Lincoln in the Bardo is the second 2017 book I've read in this category- the first being Colson Whitehead's
The Underground Railroad. Both books were selected based on their low odds on the
Ladbrook's table for Booker Prize shortlist nominees.
Lincoln in the Bardo DID make the short list,
The Underground Railroad did not.
Lincoln in the Bardo also has the top odds to win the prize- currently at 2/1. Author George Saunders is well known as a short-story writer and an essayist- I actually saw him speak last year in Los Angeles because my girlfriend is a fan and I left saying, "Well, he should write a novel." (He alluded to the fact that he was doing so during his talk.)

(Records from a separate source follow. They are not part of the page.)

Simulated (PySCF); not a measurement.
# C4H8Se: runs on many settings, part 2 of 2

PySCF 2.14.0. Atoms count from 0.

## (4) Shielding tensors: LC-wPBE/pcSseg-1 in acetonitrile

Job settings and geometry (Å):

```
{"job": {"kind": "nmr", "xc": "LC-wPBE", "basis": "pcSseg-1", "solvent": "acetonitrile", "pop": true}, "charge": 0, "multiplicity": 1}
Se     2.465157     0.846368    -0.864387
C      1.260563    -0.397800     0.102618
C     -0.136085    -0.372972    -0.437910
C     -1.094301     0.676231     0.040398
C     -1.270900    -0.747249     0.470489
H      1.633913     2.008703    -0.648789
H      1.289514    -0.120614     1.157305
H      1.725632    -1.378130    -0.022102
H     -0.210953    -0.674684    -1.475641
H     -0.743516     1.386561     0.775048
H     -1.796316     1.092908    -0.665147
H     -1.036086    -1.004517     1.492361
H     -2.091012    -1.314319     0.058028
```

So here is that novel, and yes, he did do an amazing job writing his first novel, with critical plaudits and an appearance at the top of the New York Times best-seller list. It is a very appealing package: First time novel by a known quantity, combines historical fiction and the supernatural, popular United States President (Abraham Lincoln) appears as a major character (though not the Lincoln of the title.) AND- AND- it's is very, very easy to read, written in a format where each statement is written in citation format, whether or not it takes the form of actual dialogue or a quote from a historic text about the Lincoln administration.
The Bardo of the title refers to the Tibetan spiritual concept which roughly equates to "purgatory"- neither heaven nor hell but a kind of supernatural waiting room, where unresolved issues may cause spirits to linger in the corporeal world as spirits, their issues reflected in their "physical" demeanor. The Lincoln of the title is the President's son, William "Willie" Lincoln. He died at the very beginning of the Civil War, and the story is "based" on two subsequent visits that the President made to Willie's tomb.
Saunders manages to pack an astonishing number of voices into the 300 pages- over 100 by most accounts. The other voices are other left behind spirits, and each of them adds some value to Saunders vision of Civil War era America. The grave yard in which Willie is laid to rest stands next to a paupers grave where African-Americans and vagrants were unceremoniously dumped, and thus Saunders is able to inject more social concern into a novel about ghosts and Abraham Lincoln than one might initially consider possible.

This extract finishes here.